PHIL REISMAN

Phil Reisman: Sam Zherka — a short history of violence

Phil Reisman
preisman@lohud.com

For nearly a decade Sam Zherka strutted across the Westchester scene in leisure gym wear, playing the part of a heavily bankrolled political provocateur.

Phil Reisman

Westchester's pols didn't know what to make of him. They seemed bamboozled by him. Some courted him and took his money. Others tried to stifle him, only to be badly outfoxed. A few tried to bring him into the fold, which was a mistake.

He only made fools of them in court and in the pages of his weekly newspaper, The Westchester Guardian.
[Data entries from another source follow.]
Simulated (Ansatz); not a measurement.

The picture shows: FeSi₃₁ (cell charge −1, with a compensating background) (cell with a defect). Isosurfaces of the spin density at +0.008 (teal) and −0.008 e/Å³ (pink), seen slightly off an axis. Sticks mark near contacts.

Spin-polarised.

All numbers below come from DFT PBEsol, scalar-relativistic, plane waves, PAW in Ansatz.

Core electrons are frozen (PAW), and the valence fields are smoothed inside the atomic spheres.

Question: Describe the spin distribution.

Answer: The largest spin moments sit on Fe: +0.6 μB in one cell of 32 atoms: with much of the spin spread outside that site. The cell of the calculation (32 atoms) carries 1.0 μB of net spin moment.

I once called him an agent of chaos. But federal prosecutors, who want to put him in jail on charges he obtained $146 million in bank loans by submitting false loan applications, are profiling him in much scarier terms.

In a 24-page court affidavit, they say Zherka, 46, "is physically violent" and a "habitual liar." They say he is "a danger to the community at large."

Citing independent sources, the feds say his extracurricular activities have included extortion and the selling and distributing of narcotics. On page 6 of the affidavit, they detailed his alleged exploits under the heading: "Zherka's Boasts of Involvement in Violence."

One time, a dead man was found duct-taped to a chair in the basement of Vertigo, one of his Manhattan strip clubs. According to the prosecutors, he called his brother, Ali, who told him he had "roughed someone up." Zherka instructed his brother to remove the body, prosecutors say.

The feds make Zherka out to be tougher and meaner than Mafiosi. They say that at another one of his topless joints, the VIP Club, members of an organized crime family demanded protection money. Zherka supposedly asked if they were willing to die for his money because he was certainly prepared to die to keep them from getting it.

"Zherka and his associates then stripped the men of their clothes and assaulted them," prosecutors said.

When Zherka's daughter introduced him to an African-American man she was dating, Zherka reportedly waited until she left the room, and then pointed a shotgun at the man, warning him that if he didn't stay away he would "blow his (expletive) head off." That's in the affidavit, too.

Prosecutors also pointed to the case of one Robert S. Ryan, who owned a nightclub on West 20th Street, as further proof of Zherka's violent tendencies.

On April 12, 1996, the documents say, Zherka and his brother confronted Ryan in the club's basement office where "(t)hey repeatedly punched Ryan in the head until he bled, knocked him in the ribs, dragged him by the hair, and ultimately threw him into a bathroom."

Ryan testified in court that Zherka put a gun to his head and said he would rape Ryan's wife and three daughters if he went to the police.

In Westchester, Zherka has wielded power through his considerable wealth. According to a court exhibit, his net worth is $61.8 million, which does not include property he owns in Kosovo and Albania.

Underfunded candidates for office gladly accepted his money through the auspices of the Independence Party, a shady operation with vague ideologies that basically confers endorsements in exchange for patronage. It may be charitable to say that the local politicians were naïve about Zherka. However, it's a cold stone fact that there is a long list of people from both ends of the political spectrum who tried to accommodate him one way or another, only to watch in horror as he turned on them. Those he didn't ridicule in the pages of his weekly, he sued. His nuisance suits became the stuff of legend.

Several years ago, he started a Tea Party movement to abolish county government — and for a second or two it looked like the thing actually had a chance of succeeding. People were, and continue to be, fed up with high property taxes and Zherka, perceiving the zeitgeist, deftly exploited it.

It was then, too, that in a display of cynical performance art, he propped up his own hand-picked candidate to run for county executive against Andy Spano. The candidate was Spano's estranged son, who made a couple of awkward public appearances before dropping out.

Later, in one of the more bizarre chapters of the three-ring "Zherkus" (a word coined by the aforementioned Spano), Zherka was named to the county's 23-member charter revision commission, a panel established to rewrite the county's body of law. It looked like the fox was let into the henhouse, except that Zherka resigned after one day.

He called the other commission members "political hacks."

Perhaps even more unbelievable, in Mount Vernon he was named to a police advisory board.

On Thursday, Zherka pleaded not guilty to federal charges of tax fraud, wire fraud and witness tampering that could conceivably put him in jail for the rest of his life.